Thursday, July 06, 2006

Christopher Hitchens on Alexander Cockburn and Barbara Epstein

From Christopher Hitchens' Web
A recent issue of Alexander Cockburn's Counterpunch carried a viciously unpleasant account of my supposed conduct at the memorial meeting for the late Barbara Epstein. The item alleged that I had sought an invitation to an event to which I was not invited, had then behaved boorishly, and had claimed to be the man who, with Paul Wolfowitz, had induced President Bush to invade Iraq.

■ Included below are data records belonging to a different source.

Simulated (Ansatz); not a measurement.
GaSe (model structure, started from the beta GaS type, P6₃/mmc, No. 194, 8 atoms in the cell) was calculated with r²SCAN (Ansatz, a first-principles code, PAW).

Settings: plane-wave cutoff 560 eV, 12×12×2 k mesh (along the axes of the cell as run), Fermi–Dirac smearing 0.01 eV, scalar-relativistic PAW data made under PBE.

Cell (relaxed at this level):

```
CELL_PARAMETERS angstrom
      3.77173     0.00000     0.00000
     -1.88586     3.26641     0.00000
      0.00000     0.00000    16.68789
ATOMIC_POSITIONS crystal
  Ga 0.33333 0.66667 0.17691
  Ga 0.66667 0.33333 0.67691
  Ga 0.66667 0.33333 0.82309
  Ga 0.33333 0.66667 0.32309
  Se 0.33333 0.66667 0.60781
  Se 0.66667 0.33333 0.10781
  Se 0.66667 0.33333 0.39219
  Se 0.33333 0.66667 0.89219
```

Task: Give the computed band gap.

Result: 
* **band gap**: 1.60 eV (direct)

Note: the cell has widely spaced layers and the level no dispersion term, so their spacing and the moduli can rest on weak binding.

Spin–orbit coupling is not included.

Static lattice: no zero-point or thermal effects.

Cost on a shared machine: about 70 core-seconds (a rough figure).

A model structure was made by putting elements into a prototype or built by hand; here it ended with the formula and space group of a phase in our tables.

I do not mind the normally cheerful and freehand satires that Cockburn produces about me, but the attempt to make Barbara Epstein's memorial into a theater for his abuse seems to me to cross a line of decency. As it happens, I was notified of her death, and of the arrangements, by an a series of emails from the New York Review of Books. I was also honored by an invitation from her son and daughter. I have since received a kind letter from Jacob Epstein, unsolicited, which I am not at liberty to quote in full. However, he does not object to my citing him as saying: "There is no question you were invited to Barbara's memorial, as Helen and I asked you. The Counterpunch thing about this was incorrect."

That's all that needs to be said about the only hurtful defamation. As to the rest of it, I wouldnt have been able to act the part of a drunken hack even if I had wanted to, since a fellow-guest and close friend of the family was overcome by the heat while I was talking to him downstairs, and I had to spend most of the time in the lobby and on the sidewalk, waiting for the Emergency Services and keeping him company. I do recall being briefly snubbed by Jean Stein as she passed through the lobby, but I found I could bear that.

When people ask me about "my war" in Iraq, I do tend to say that it was indeed I who started it. Cockburn and his mean-minded second-hand and third-rate informants have even got my heavy sarcasm wrong, and don't mind making Barbara Epstein's memorial seem like a vulgar brawl, instead of the dignified and touching occasion that it was, if it will serve their purpose.